At this stage your CloudStack apikey and secretkey need to be entered in the gcutil auth_helper.py file at gcutil/lib/google_compute_engine/gcutil/auth_helper.py.

Again not ideal but hopefully gcutil or the Cloud SDK will soon be able to configure those without touching the source. Darren and Ian opened a feature request with google to pass the client_id and client_secret as options to gcutil, hopefully future release of gcutil will allow us to do so.

Now, create a cached parameters file for gcutil. Assuming you are running gstack on your local machine, using the defaults that were suggested during the configuration phase. Modify ~/.gcutil_params with the following:

--auth_local_webserver
--auth_host_port=9999
--dump_request_response
--authorization_uri_base=https://localhost:5000/oauth2
--ssh_user=root
--fetch_discovery
--auth_host_name=localhost
--api_host=https://localhost:5000/

Warning: Make sure to set the --auth_host_name variable to the same value as GSTACK_BIND_ADDRESS in your ~/.gstack/gstack.conf file. Otherwise you will see certificates errors.
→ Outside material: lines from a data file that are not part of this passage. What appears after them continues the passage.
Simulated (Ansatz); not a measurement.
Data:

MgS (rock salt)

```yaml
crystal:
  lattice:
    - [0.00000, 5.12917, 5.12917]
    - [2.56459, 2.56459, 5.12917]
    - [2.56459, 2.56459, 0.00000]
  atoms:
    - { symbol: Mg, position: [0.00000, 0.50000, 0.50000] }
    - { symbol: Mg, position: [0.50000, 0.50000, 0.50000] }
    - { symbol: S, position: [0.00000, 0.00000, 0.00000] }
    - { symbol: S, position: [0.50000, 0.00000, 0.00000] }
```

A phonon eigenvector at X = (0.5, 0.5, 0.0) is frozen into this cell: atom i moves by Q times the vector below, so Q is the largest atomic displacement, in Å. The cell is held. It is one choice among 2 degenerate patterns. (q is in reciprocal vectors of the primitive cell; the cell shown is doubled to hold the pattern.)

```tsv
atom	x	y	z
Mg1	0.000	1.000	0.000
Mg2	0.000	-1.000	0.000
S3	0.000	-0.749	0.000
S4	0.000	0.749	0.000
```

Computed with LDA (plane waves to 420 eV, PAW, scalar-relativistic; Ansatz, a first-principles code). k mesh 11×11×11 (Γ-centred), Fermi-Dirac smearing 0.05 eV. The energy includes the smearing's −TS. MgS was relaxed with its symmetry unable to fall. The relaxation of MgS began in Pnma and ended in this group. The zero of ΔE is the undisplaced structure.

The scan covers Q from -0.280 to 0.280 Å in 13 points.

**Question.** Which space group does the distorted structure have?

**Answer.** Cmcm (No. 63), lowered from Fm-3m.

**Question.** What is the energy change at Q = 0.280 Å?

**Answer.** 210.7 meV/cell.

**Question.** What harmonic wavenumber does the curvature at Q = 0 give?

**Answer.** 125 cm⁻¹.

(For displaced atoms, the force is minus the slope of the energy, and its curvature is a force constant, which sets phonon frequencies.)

With this setup complete, gcutil will issues requests to the local Flask application, get an OAuth token, issue requests to your CloudStack endpoint and return the response in a GCE compatible format.

Example with exoscale.

You can now start issuing standard gcutil commands. For illustration purposes we use Exoscale. Since there are several semantic differences, you will notice that as a project we use the account information from CloudStack. Hence we pass our email address as the project value.

Let's start by listing the availability zones:

$ gcutil --cached_flags_file=~/.gcutil_params --project=runseb@gmail.com listzones
+----------+--------+------------------+
| name     | status | next-maintenance |
+----------+--------+------------------+
| ch-gva-2 | UP     | None scheduled   |
+----------+--------+------------------+

Let's list the machine types or in CloudStack terminology: the compute service offerings and to list the available images.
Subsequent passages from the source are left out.